US says Cuba accepted offer of humanitarian aid

The American Secretary of State, Marco Rubio, stated this Thursday (21) that the Cuban regime has accepted an offer from the United States of US$100 million in humanitarian aid, but that it is not yet clear how this aid will be delivered.

“They say they accepted. Let’s see if that means (it will work),” Rubio told reporters in Miami, according to information from the Associated Press.

“We are not going to provide humanitarian aid that ends up in the hands of their (the Cuban regime’s) military company. And then they take this material, sell it in dollar stores and pocket the money,” Rubio said.

The Donald Trump administration had offered US$100 million in humanitarian aid to Cuba, under the condition that such aid be distributed through the Catholic Church and other independent organizations and not by the Cuban regime.

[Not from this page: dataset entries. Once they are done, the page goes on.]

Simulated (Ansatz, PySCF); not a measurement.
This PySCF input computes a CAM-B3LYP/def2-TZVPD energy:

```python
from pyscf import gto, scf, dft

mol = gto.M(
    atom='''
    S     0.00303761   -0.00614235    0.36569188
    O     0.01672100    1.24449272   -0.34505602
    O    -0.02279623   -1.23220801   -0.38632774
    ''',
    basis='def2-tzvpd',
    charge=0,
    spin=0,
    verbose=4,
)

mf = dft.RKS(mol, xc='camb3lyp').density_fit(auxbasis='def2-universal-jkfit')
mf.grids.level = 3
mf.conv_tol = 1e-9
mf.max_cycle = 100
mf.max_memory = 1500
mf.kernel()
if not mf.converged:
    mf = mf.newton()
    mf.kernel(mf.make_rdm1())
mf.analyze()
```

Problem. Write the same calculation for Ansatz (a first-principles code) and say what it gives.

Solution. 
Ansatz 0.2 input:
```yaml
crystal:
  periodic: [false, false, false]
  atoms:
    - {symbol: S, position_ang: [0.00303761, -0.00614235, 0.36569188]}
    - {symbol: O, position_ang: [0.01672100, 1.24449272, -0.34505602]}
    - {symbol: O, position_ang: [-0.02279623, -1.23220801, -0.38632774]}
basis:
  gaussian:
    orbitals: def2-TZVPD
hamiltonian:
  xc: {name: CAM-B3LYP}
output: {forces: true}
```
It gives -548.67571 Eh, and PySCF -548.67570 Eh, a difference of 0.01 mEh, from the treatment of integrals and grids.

Cuban dictator Miguel Díaz-Canel had said before Rubio’s statement this Thursday that the Castro dictatorship would accept the aid “if the US government is truly willing to provide assistance in the announced amount and in full compliance with universally recognized humanitarian aid practices.”

Rubio’s comment was made one day after the American government announced the indictment of former Cuban dictator Raúl Castro for the deaths of four Cuban-American activists in the shooting down of two civilian planes in 1996, raising tensions between the two countries.